Agents in the Claims Process

By | June 26, 2000

In any service industry, speed in responding to customer requests, customer satisfaction with performance (both in the short run and in the long), and accuracy in statements made are all terribly important. The three are not, however, always in harmony. Thus, for example, policyholders want to hear that there is coverage, or that there is probably coverage, when it is quite possible that there isn’t or where the matter is quite uncertain.

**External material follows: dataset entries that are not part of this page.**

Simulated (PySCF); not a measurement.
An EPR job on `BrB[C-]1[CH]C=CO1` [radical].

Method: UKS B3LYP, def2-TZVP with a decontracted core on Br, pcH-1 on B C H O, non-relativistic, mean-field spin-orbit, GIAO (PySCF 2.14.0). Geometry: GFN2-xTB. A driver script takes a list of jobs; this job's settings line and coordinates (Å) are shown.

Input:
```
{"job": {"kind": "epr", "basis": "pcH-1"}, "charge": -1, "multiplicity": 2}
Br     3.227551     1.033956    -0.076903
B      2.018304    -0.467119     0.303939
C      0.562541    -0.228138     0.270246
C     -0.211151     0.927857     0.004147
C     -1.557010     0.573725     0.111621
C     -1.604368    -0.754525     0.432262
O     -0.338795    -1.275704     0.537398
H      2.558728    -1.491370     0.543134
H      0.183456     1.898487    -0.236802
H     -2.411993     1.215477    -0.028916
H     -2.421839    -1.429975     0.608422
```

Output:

Further, policyholders are frequently at sea about coverage. They do not want to pay for legal advice on the subject. Often, attorneys representing policyholders across-the-board don’t know very much about insurance, and the policyholder doesn’t know who specializes in such matters. It seems quite appropriate to many policyholders that their insurance agents should know what is covered and what is not. After all, in some sense, they sold the stuff.

Moreover, some large insurance brokerage houses tout the fact that they have claims departments. Sometimes, these departments are staffed by very experienced claims people.

Finally, to some degree, both policyholders and insurance companies understand that agents are likely to be advocates for the interests of policyholders. Often this means that agents argue for coverage. Of course, agents tend to take a moderate approach to this advocacy, as they should, and they tend to shuttle back and forth between policyholders and insurance companies, trying to create a dialogue.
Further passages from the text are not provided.